Before Launching A New Product Or Service
Before launching a new product or service, or even a new business, what do you think is the most important thing you must do? Is it to read a bunch of market research reports? Is it to look at what your competitors are doing? Is it to calculate the gross profit you will make on each unit you will sell? While these are all important, in fact, the most important and most overlooked step is to ask your customers what they need!
Not everyone agrees on this point. In fact, many prominent and amazing entrepreneurs have made statements to the effect: “Customers don’t really know what they want, and even if they do, they cannot articulate it too well, particularly in a market research environment.” It’s hard to argue with Steve Jobs’ success in developing extraordinary products, of course, but I think that if done correctly, asking your customers and prospects a few questions, can inform how your develop your products and services and help increase your odds of success.
In particular, along with several other successful entrepreneurs I know personally, and several others I have studied and learned from recently, I believe it is useful to ask your clients and prospects the following questions. Then, just let them talk, or let them type if it’s a written survey.
The first question you should ask them is: “What are the three (or five) biggest challenges you face in trying to accomplish X (whatever is relevant to the product or service you are considering offering, or more broadly, the market you are entering).”

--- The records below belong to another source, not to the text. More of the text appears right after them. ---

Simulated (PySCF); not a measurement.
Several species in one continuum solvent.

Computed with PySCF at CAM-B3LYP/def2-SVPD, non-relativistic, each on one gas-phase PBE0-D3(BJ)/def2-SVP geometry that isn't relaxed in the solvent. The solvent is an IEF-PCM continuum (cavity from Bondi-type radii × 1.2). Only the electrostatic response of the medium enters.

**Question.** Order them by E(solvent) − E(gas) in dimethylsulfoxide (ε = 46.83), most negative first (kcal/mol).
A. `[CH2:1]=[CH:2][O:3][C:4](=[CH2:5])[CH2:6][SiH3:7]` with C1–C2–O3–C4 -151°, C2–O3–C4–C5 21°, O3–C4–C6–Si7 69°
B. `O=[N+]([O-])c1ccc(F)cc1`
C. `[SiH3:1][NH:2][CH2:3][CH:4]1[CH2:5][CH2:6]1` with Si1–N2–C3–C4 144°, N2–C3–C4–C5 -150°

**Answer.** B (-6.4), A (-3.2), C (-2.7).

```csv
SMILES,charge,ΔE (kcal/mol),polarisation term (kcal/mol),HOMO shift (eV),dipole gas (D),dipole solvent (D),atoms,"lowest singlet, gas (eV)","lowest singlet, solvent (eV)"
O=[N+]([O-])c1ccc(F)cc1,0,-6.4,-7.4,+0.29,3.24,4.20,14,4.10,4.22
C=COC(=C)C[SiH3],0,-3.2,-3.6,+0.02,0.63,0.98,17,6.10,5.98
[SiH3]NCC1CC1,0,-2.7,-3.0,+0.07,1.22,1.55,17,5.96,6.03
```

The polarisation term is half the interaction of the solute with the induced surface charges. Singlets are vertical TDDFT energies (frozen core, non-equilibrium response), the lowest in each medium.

The second question you should ask is: “What is the one issue or risk (or potential issue or risk) you face that keeps you awake at night related to X (your potential offering)?”
The third question you should ask is: “What are your biggest frustrations in or with X (the issue or situation you’re trying to address with your new offering).”
The fourth question you should ask is: “What would have to happen for you to double (or triple, or whatever makes sense in the context of your offering) your productivity (or enjoyment, or whatever metric makes the most sense) in X (the area of your offering)?
The fifth question you should ask is: “What have you already tried to solve the challenges (or issues, etc.) that you are facing in or with X? Did they work? If not, or if they partially worked, where did they go wrong and what worked well?”
There are other questions you can and maybe should ask, of course, but these get to the core of what you’re trying to determine before you take the next steps in launching your product, service, or business. That core is: what are the pain points that your customers and prospects are struggling with and what are their aspirations?
Some would tell you that it’s sufficient just to know the points of pain, but I am becoming increasingly convinced that in order to reach your peak as a marketer and entrepreneur, you must also orient yourself toward the aspirations of your customers and prospects. As humans, we usually work hard to avoid pain, but we also strive to achieve our aspirations. While most marketing studies and anecdotal evidence I’ve seen confirm that the instinct to avoid pain is stronger than the motivation to seek “pleasure,” your effectiveness is even greater when you can take both into account in formulating your product development and marketing strategies.
Don’t launch products, services, or businesses without asking your prospective customers about their needs, concerns and aspirations. I know that sounds like common sense, but you’d be amazed how many entrepreneurs I’ve met who have committed the cardinal sin of launching a new product, service, or business based on their own tastes, thinking that they’re representative of what the market seeks and needs. That approach typically does not end well.